You are viewing a plain text version of this content. The canonical link for it is here.
Posted to user@flink.apache.org by Avi Levi <av...@bluevoyant.com> on 2018/12/03 10:45:40 UTC

Looking for example for bucketingSink / StreamingFileSink

Hi Guys,
very new to flink so my apology for the newbie questions :)
but I desperately looking for a good example for streaming to file
using bucketingSink / StreamingFileSink . Unfortunately the examples in the
documentation are not event compiling (at least not the ones in scala
https://issues.apache.org/jira/browse/FLINK-11053 )

I tried using bucketing sink with streamingFileSink (or just
streamingFileSink ) and finally tried to implement a writer but with no
luck.
BucketingSink seems to be a perfect fit because I can set the batch
interval by time interval or size which is exactly what I need.

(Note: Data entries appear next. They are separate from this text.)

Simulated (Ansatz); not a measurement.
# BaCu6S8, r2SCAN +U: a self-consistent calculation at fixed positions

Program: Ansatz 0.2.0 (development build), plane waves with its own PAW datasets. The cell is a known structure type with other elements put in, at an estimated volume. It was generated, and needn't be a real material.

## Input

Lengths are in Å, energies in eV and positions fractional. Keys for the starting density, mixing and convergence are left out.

This is my last attempt (sample project)
<https://bitbucket.org/avilevi/kafka-flink-parquet/src/master/> which
results a lot of "pending" files.
*Any help would be appreciated*

*Thanks*
*Avi*

Re: Looking for example for bucketingSink / StreamingFileSink

Posted by miki haiat <mi...@gmail.com>.
HI Avi ,
Im assuming that the cause  of the "pending" file is because the checkpoint
isn't finished successfully [1]
Can you try to change the checkpoint time to 1 min as well .


Thanks,
Miki



[1]
 https://github.com/apache/flink/blob/master/flink-connectors/flink-connector-filesystem/src/main/java/org/apache/flink/streaming/connectors/fs/bucketing/BucketingSink.java#L131
<https://github.com/apache/flink/blob/master/flink-connectors/flink-connector-filesystem/src/main/java/org/apache/flink/streaming/connectors/fs/bucketing/BucketingSink.java#L131>

On Mon, Dec 3, 2018 at 12:45 PM Avi Levi <av...@bluevoyant.com> wrote:

> Hi Guys,
> very new to flink so my apology for the newbie questions :)
> but I desperately looking for a good example for streaming to file
> using bucketingSink / StreamingFileSink . Unfortunately the examples in the
> documentation are not event compiling (at least not the ones in scala
> https://issues.apache.org/jira/browse/FLINK-11053 )
>
> I tried using bucketing sink with streamingFileSink (or just
> streamingFileSink ) and finally tried to implement a writer but with no
> luck.
> BucketingSink seems to be a perfect fit because I can set the batch
> interval by time interval or size which is exactly what I need.
>
> This is my last attempt (sample project)
> <https://bitbucket.org/avilevi/kafka-flink-parquet/src/master/> which
> results a lot of "pending" files.
> *Any help would be appreciated*
>
> *Thanks*
> *Avi*
>